Having read the news from NESF today:

 Twelfth Dividend Target

NextEnergy Solar Fund, a leading specialist investor in solar energy and energy storage, is pleased to announce the Board has approved a maintained dividend target of 8.43p per Ordinary Share for the financial year ending 31 March 2026.

The Board believes that this maintained dividend target appropriately balances the interests of the Company’s shareholders and other stakeholders with the Company’s available uses of capital. The Company’s dividend target offers an attractive c.12% dividend yield which is fully covered, representing one of the largest dividend yields in the FTSE 350 based on the Company’s closing share price on 14 May 2025.

The dividend target is forecast to be covered in a range of 1.1x – 1.3x by earnings post-debt amortisation, supported by a high degree of visibility of the Company’s revenues.  As of 15 May 2025, the Company’s forecasted total revenues for the year ending 31 March 2026 are 94% fixed through its RPI-linked government-backed subsidies and the Company’s active power hedging strategy.

 Irradiance across the period has been lower than we have seen in recent years, however, pleasingly the months that follow this quarter have benefited from excellent weather and we look forward to this being reflected in portfolio numbers in future updates. 

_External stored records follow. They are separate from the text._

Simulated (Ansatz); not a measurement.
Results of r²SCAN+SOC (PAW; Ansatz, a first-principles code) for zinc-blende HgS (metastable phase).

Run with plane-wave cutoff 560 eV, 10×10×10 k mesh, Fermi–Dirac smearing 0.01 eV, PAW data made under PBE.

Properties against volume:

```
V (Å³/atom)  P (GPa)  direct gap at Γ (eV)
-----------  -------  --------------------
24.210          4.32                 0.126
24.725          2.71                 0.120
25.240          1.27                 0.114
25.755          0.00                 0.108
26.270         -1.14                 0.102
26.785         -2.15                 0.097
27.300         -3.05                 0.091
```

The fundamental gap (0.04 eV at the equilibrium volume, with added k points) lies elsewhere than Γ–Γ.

Having done your own research, you can only own trust the management until they are proved wrong, it could be market forces outside their control or they may have been too optimistic with their fcast

You may want to buy the yield but are still nervous because the yield is above the market average, so you could pair trade with a lower yielding Gilt or U$ Treasury, both are risk free if held until maturity.

If you had 10k to invest.

5k in NESF would provide yield of around 12%

5k in a government gilt, held withing a tax free wrapper.

A blended yield of 16%, so a yield 8% a year to re-invest back into your Snowball.